I have made many changes to the engine controller. I started the project using an Arduino mega to control the fuel injectors. This did work quite nicely although I decided that I should also be controlling the engine timing, retarding the ignition on boost to avoid the inevitable detonation that would destroy the engine.

A friend suggested the Infineon line of micro controllers. These have much more processing power, many more hardware timers and a floating point unit for super-fast calcs.

I rebuilt the controller using an XMC4700_relax kit. The XMC4700 lite kit would have been adequate. The relax kit features an ethernet port, SD card slot and a CAN transceiver. I had dreams of a web server based dashboard for the car at one point. I will spend some time on this when the car is fully working.

Here is the controller all wired up in its box. The blue PCB is the wide band lambda sensor controller:

The XMC4700 feeds serial data to an Arduino in the car which presents this on a LCD display. This works quite nicely. I can also connect my laptop to the USB port on the Arduino which feeds CSV data out of the virtual serial port for data logging. I spent ages looking for a program to graph and log the live data. I finally stumbled across telemetry viewer http://www.farrellf.com/projects/software/2017-02-11_Telemetry_Viewer_v0.3/ which is very good. The Arduino display also has an alarm buzzer which sounds when 100% injector duty is reached or when the fuel burn goes lean on boost.

The serial data contains quite allot of information. Currently I am displaying RPM, MP = manifold pressure (gauge, mBar), Af = air fual ratio (lambda), Lt = lambda sensor temperature (°C). The lambda temperature is important because the sensor won't return an accureate reading untill the sensor is 780°C. Initially I installed the sensor too close to the output of the turbo. It wasnt getting too hot but the wide temperature fluctuations made it hard for the lambda controller to maintain the correct temperature.

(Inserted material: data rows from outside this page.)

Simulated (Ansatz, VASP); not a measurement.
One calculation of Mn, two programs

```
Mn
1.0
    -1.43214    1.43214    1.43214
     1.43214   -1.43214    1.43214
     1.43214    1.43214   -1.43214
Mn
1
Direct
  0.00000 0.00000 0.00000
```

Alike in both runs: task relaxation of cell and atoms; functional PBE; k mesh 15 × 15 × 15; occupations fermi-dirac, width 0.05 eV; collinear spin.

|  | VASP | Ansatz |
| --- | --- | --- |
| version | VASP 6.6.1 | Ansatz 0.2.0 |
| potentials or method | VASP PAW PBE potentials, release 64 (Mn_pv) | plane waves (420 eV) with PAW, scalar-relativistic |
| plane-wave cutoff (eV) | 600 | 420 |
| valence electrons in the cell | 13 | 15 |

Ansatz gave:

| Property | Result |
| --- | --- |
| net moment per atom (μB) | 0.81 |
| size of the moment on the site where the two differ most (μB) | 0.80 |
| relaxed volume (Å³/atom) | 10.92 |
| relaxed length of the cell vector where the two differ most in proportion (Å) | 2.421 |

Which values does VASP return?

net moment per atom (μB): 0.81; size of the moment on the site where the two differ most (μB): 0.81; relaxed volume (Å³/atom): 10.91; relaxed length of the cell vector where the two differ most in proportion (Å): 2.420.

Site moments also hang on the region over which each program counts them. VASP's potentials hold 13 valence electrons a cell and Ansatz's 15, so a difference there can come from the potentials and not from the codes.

I can now control the fuel injectors and add fuel where I want to based on the engine RPM and boost pressure. The pressure sensor input to the car ECU is limited at a certain voltage (to prevent it thinking the sensor has failed out to high output and cutting the fuel) this is called a ‘fuel cut defender’ in the car word and can be purchased for £140 from AEM. I made one using 1 op-amp IC. Will cad up the schematic and post at some point.

Still outstanding is control of the ignition timing. The engine uses inductive sensors monitoring a toothed wheel on the crank and cam shafts to determine its position. I am monitoring the sensors, detecting the peaks with a comparator and feeding a signal back out to the car ECU. When I want to retard the ignition, I can delay these signals.

Initially I was picking up interference causing the controller to trigger on false inputs. A RC filter sorted this out. I was getting a nice clean pulse for every high signal from the inductive pickups however the engine still would not run. A friend suggested that perhaps the car ECU is looking for the point in which the inductive sensor swings from positive to negative.

I made a circuit to add a negative pulse after the positive pulse using a cd14538. I’m temporarily using a 9V battery to get a -5V signal. This is only for testing hence the horrible bodge tape.

This is the pulse generated. Blue is the output from the cam sensor and yellow is the signal fed to the car ECU:

I connected this up and the engine started and ran perfectly at tick over. Increasing the revs caused the engine to cough and splutter.

Using a scope I could see that sometimes the comparator monitoring the inductive pickup would miss pulses. This happens after the missing tooth on the trigger wheel. I can increase the threshold voltage on the comparator to prevent this to a certain extent but then the small peak after the missing tooth gets missed. Also the car will not start is the threshold is more than 1V as the inductive pickup voltage is low when the engine is turning slowly on the starter. If the car ECU doesn’t detect every pulse for one crank rotation it seems to loose sync with the engine and cut fuel.

Here the yellow trace is the signal feeding a the comparator after the RC filter. The blue trace is the output from the comparator into the XMC4700.

Having throught about this the RC filter is probably to blame. It would be nice to have some more scope channels to see what the output from the cam sensor did here but I am sure it went negative. Need to reduce the C and test again.